In my life as a Buddhist practitioner, I have gone from early days with the Friends of the Western Buddhist Order (now Triratna) to primarily Geluk Tibetan teachings, to Vipassana, to a bit of a mix of a few parts Zen and a few parts Theravāda. I sometimes tell people about this and their expression is exasperation, or sometimes confusion. “This isn’t the way it’s supposed to be done,” they sometimes say.
Yet here I am. And in general, if they care to hear a bit more and I explain my various geographic wanderings, it begins to make more sense to them. It is not that I am unstable or flighty or incapable of choosing; it’s just that my circumstances have changed a lot over the years and I have had to be adaptive and change with them in order to grow, to have community (sangha) nearby, and to develop my practice.
As I’ve moved from the US to the UK and back again, and back and to India and now Hong Kong, I’ve had to re-assess potential sanghas. Or, as some people do, I could stick with “my tradition” but alone, or connected only through the internet or telephone with teachers and fellow practitioners. For whatever reason, I have never felt so connected to (or limited by) any particular tradition that I needed to do that. Instead I sought out new community, humans in flesh and blood, everywhere I’ve gone. This has brought me to many different Buddhist groups and even to Unitarian Universalism.

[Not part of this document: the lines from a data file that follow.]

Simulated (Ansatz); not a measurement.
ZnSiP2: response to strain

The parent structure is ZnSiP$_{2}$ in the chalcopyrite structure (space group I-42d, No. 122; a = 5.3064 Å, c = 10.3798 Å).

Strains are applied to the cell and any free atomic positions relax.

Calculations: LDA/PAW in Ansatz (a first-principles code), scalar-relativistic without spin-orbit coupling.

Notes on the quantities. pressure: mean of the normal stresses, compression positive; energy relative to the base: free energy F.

As a bee gathering nectar does not harm or disturb the color and fragrance of the flower; so do the wise move through the world. – Dhammapada: Flowers, verse 49
There is a certain “going with the flow” to all of this. And yet there is also a “going deeper,” or, I hope, a “gathering nectar” in the process. With each new tradition I learn more about the depths and complexities of human history and the many ways sincere religious practitioners have sought to make sense of themselves and their world. I take part, I diligently practice, I endeavor to not impose my own will on these groups.
I continue to grow and learn. And along the way I am lucky enough also to teach, thus giving back to the world some of what I have so kindly been offered. Though making no claim to be “the wise,” I do hope this in some way puts me on the same general path as so many of those I have considered wise before me.